These gooey marshmallow s’mores cookies are another favorite from my days of peddling cookie dough. The dough is full of crushed graham crackers, my favorite Kerrygold butter, Guittard milk chocolate chips (the BEST, I promise!), and lots of marshmallow flavor from mini marshmallows AND marshmallow bits.
If you haven’t tracked down marshmallow bits already to make my Cornflake Marshmallow Cookies, what are you waiting for?! The bits may seem like an obscure ingredient, but they give the cookies lots of marshmallow flavor without all of the spread of normal marshmallows. I grab mine at Target, but you can also buy them on Amazon if your Target doesn’t carry them.
I’m a big fan of mixing up a batch and freezing the dough, so you can bake a couple cookies fresh whenever you want!
Gooey Marshmallow S’mores Cookies
Ingredients
- 3 cups crushed graham crackers 272g
- 2 cups flour 284g
- 1 tbs cornstarch
- 1 tsp baking soda
- 1 tsp kosher salt
- 1 cup salted Kerrygold butter, room temperature* 227g
- 2 cups brown sugar 396g
- 2 large eggs
- 1 tbs vanilla
- 11.5 oz bag milk chocolate chips Guittard is best!
- 1 cup marshmallow bits
- ¾ cup mini marshmallows
Instructions
- Whisk together crushed graham crackers, flour, cornstarch, baking soda and salt in a medium bowl.

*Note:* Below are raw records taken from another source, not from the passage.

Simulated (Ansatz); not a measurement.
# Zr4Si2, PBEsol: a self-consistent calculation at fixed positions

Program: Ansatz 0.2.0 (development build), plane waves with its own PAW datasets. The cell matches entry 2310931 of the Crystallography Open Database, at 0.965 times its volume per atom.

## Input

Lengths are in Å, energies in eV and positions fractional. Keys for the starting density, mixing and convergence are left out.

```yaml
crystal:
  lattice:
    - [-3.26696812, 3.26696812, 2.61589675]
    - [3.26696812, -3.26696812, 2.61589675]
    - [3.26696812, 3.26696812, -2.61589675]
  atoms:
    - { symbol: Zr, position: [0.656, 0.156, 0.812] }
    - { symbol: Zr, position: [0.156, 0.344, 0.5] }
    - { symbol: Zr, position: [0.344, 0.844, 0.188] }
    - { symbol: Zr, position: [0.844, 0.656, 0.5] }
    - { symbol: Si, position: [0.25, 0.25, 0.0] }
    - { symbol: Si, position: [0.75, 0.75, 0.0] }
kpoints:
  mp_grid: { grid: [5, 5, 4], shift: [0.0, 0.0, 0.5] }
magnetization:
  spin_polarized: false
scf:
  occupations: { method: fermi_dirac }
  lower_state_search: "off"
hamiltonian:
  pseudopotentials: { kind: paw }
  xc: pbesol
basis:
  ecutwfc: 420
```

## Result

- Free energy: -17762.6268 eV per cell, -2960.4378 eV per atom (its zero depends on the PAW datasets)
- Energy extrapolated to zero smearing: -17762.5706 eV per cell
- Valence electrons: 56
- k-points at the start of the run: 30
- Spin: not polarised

- In the bowl of a stand mixer, cream butter and brown sugar together with a paddle attachment until light and fluffy, about 2-3 minutes at a moderate speed.
- Add eggs one at a time, mixing well after each addition. Stir in vanilla.
- Turn mixer to lowest setting and add dry ingredients, mixing until just barely combined. Add chocolate chips, marshmallow bits and mini marshmallows and gently mix to incorporate.
- Scoop dough into cookie dough balls (I use my hands) that weigh about 100g each. Do not flatten or roll the dough into smooth balls – the more nooks and crannies, the better! Place in the fridge to chill for at least one hour, but up to 48 hours, before baking.**
- Preheat the oven to 350' (325' convection). Bake cookies, 6 at a time, on a parchment or silpat-lined baking sheet for 12-15 min, until lightly golden on top and bottom***
- Let cookies sit on baking sheet for 10 minutes to set. You can use a spatula to gently nudge edges of cookies into a circular shape while cookies are still warm. Transfer to a wire rack to finish cooling.